Annotation Design
Annotation projects (treebanks, sembanks, NER corpora, discourse annotation) have design metadata that is orthogonal to the linguistic content of the annotations themselves. Just as experimentDef captures four independent dimensions of experiment design, Layers captures annotation project design through composable, independent dimensions.
Orthogonal Dimensions
Every annotation project can be described along four independent axes:
sourceMethod (per-layer): How the annotations were produced. A UD treebank might have manually annotated POS tags but automatically predicted lemmas. This varies per layer, so it lives on annotationLayer.
redundancy (project-level): How many annotators work on each item, and how they are assigned. OntoNotes double-annotates; a silver treebank has zero human annotators.
adjudication (project-level): How disagreements between annotators are resolved into a final annotation. Expert adjudication, majority vote, discussion, automatic merge, or no adjudication at all.
qualityCriteria (project-level): What acceptance criteria the project enforces. Agreement thresholds, evaluation metrics, scope of measurement.

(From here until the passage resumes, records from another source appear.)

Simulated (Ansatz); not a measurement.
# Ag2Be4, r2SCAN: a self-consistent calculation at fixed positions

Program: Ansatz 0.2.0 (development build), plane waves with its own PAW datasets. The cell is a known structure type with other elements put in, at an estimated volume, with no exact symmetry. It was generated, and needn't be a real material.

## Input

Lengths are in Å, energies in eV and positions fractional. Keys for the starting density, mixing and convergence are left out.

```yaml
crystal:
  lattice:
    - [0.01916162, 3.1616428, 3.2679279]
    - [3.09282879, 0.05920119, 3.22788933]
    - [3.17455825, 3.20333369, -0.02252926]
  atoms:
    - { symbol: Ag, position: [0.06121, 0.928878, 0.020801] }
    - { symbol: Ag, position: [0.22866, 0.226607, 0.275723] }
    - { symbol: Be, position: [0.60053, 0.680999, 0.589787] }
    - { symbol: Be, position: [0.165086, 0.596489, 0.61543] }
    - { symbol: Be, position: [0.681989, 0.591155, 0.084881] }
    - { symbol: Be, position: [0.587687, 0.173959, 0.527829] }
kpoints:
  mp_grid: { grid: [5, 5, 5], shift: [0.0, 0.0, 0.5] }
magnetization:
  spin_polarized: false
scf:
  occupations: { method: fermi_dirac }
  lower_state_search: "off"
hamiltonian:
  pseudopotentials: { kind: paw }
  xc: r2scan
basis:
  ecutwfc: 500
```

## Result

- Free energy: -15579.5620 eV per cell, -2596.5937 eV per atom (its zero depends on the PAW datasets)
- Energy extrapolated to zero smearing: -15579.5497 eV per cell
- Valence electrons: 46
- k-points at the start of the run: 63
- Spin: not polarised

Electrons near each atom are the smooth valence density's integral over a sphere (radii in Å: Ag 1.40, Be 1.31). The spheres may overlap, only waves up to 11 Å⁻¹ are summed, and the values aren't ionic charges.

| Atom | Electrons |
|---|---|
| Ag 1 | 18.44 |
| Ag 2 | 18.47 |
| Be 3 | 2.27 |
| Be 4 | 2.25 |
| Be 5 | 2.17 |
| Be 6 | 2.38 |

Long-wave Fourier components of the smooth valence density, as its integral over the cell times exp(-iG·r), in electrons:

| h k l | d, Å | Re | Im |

These are fully independent. A manually annotated treebank can use single annotation with no adjudication, or double annotation with expert adjudication and a kappa threshold. A crowd-sourced NER corpus can use 5-way redundancy with majority vote and F1-based quality control. The source method, redundancy, adjudication, and quality criteria compose freely.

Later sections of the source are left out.